The if statement checking the Level.NetMode is written to exclude dedicated servers since they could never be clients. Remember that excluding ,Role == Role_Authority will also exclude Listen servers as they are simply a client attached to a self server.
In most cases, I wanted the client to update its HUD whenever a weapon/shield was switched to a new type. Because I used the Level.TimeSeconds to time a lot of the HUD events, simply parsing the Level.TimeSeconds between the server and the client will not work as Level.TimeSeconds starts when the engine was first started. Thus the difference between a server's Level.TimeSeconds and the client's Level.TimeSeconds can be very minimal to extremely large.

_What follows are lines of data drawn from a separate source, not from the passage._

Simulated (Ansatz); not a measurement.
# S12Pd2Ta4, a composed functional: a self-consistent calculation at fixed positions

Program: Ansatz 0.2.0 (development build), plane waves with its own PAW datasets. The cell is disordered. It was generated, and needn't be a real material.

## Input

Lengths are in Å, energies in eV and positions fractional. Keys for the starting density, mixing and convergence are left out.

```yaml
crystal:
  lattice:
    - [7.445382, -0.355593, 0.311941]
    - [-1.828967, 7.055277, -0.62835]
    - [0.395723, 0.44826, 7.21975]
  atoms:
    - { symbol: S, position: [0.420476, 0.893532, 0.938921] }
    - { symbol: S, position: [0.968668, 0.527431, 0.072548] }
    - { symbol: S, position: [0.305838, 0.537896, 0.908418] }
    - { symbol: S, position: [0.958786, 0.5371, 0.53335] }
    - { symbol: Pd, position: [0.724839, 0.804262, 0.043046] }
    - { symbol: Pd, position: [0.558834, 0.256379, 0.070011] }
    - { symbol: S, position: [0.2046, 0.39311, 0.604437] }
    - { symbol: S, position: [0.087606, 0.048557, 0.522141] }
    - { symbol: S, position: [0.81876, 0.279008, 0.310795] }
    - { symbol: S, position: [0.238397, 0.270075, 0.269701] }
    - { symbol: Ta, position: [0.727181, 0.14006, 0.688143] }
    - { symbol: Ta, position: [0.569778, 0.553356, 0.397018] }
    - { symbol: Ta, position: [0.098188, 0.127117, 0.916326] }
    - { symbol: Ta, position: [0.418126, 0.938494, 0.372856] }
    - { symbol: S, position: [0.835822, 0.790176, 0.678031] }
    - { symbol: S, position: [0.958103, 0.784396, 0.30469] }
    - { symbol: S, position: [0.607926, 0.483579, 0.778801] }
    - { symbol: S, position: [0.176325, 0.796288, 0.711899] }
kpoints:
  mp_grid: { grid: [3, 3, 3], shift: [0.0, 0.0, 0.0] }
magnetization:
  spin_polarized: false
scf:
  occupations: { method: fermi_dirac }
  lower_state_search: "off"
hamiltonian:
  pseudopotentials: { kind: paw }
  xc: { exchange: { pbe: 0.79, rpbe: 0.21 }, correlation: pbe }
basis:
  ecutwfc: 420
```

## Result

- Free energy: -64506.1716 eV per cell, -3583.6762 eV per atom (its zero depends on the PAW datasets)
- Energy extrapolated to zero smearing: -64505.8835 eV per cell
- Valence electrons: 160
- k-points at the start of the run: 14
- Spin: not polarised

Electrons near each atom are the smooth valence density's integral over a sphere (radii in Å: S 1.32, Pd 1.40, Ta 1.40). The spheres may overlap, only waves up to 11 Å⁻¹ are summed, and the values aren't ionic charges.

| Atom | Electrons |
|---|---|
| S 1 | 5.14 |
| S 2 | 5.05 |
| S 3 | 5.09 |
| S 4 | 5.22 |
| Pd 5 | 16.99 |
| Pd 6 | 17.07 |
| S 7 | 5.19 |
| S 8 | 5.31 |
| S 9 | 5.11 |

However, since the HUD is only ever owned by the client (Servers do not maintain a server copy of the client's hud) then the client can be responsible to notify the HUD of the change that occured. By using the above example, I could also append to the 'if(PlayerController(Controller) != None)' with a 'PlayerController(Controller).myHud != None' to further weed out servers/clients that no longer had a HUD (and to prevent an access none from occuring).
The client side notification can be hacked, but there would be very little point in doing so, as it is the server that maintains the weapon/shield status not the client. Thus, the client side only notification can be considered 'safe to hack'.
The second element was telling a client about a server event. While this can range from simple (tank shell attacking you) to somewhat difficult (tank shell hit you, made a special effect on you and placed a timer of it's effects on you). Thus the level of planning further increases. The model I took for this approach was:
- Server event occured
- Server parses event to ensure validity
- Server generates reactions to events
- Server sends event to Client
- Client receives
- Client updates simulation
- Complete
All of the server side is pretty easy. However, when a tank had a special effect placed onto it, a small boolean was altered on the server to let the client know the effect is in effect. For example, bConcussed was set true when the concussion effect was in play and false to when it wasn't. The server governs this variable and the client is normally never allowed to change it. The replication looked a little like this,
replication { un/reliable if(bNetDirty && Role == Role_Authority) bConcussed; }
The properties of this, tell that when the variable differs between the client and server for the server to replicate the variable again. This was used for a different purpose that I will explain later on.
Previously when I first wrote this code, I would simply simulate a client function to spawn the client side effects which would then attach itself to the owner of the effect. The owner was then responsible for the destruction of the effect. However the problems that occured with this was that it used several replication steps (First replicate the effect was needed, then the effect replicate back to the server and its owner about its existence and then for the owner to sometime replicate the function to destroy the effect). This wasn't the best approach for this. Not only was it bad replication but it was also poor in maintaining the intregrety of the simulations between the server and the client but sometimes the effects wouldn't be removed or sometimes the effects would appear incorrectly.
Thus what I decided to do was to have the server set a variable which indicated the status of the effect. The client then checks for this variable and maintains its effects client side only. While the effects could be hacked, the hacking of this part isn't anything special as it would only hinder the cheater in that he wouldn't know what effect was being done on him/her.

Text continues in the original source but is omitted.